The county is re-scheduling a rescue mission for August to remove fifty domestic ducks that were dumped at Ascarate lake.

Wild ducks, geese and other water fowl seasonally make Ascarate lake home, but domestic fowl left behind by their owners in the same area are affecting the eco-system. While trying to survive without the skills to do so, they end up fighting the wild animals because they're scared and can cross breed.

It's a sad evolution that county leaders have been aware of for years. County commissioner David Stout said due to limited resources, taking action to prevent them getting dumped and to aid the animals was an issue, but they’re now taking the necessary steps to address the problem.

“We’re dealing with several issues at the park, but it is important to us to make sure that animals are taken care of and that they're not being left there. The signs are at the park now to warn people it is illegal to dump animals, and hopefully this will deter them,” he said.

The signs, however, were approved over a year ago, and there was a delay getting them posted due to limited funding and a change in staff.

“We had approved the spending for that last year as well, but our parks department had some turnover, there was some changes and putting the signs up sort of fell through the cracks,” Stout said.

Rescue efforts have been organized by local advocates and rescues along with the county. Stout tells KFOX14 that these events take a lot of coordination and effort between all the parties. According to park staff, they have not seen as many domestic animals dumped this year compared to past years, but a recent rescue to save some fifty ducks at the lake in May had a setback due to issue with the lake.

“We had some issues with the water. Some fish starting showing up dead, and we were scared that something was going on. So we cancelled it because we wanted to make sure that we didn't have any contamination, we didn't want people getting into the lake for the roundup and putting their health at risk,” Stout said.

Following the scare, the county rain test and found there was no contamination or algae in the lake.

Stout said preparations are now back on to save the dumped ducks sometime in August.

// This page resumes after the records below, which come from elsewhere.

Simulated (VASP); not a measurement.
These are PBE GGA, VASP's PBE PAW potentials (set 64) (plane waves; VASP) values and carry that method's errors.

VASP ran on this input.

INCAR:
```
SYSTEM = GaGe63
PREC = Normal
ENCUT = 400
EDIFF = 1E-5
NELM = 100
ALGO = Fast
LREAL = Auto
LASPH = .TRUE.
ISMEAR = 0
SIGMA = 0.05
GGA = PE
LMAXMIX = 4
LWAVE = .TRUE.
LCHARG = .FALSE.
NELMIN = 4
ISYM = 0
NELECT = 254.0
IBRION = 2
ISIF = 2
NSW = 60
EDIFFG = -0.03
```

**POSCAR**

“We bought some fencing and bought some feed so that a couple of weeks before the roundup, the ducks can get acclimated to feeding in a certain area. We hope this works and is better than being in boats and chasing them around the lake with nets,” he said.

This is the first time a strategy like this will be used to save these animals, and county officials hope it will not only save time, but help save more domestic animals dumped at the lake, all at once.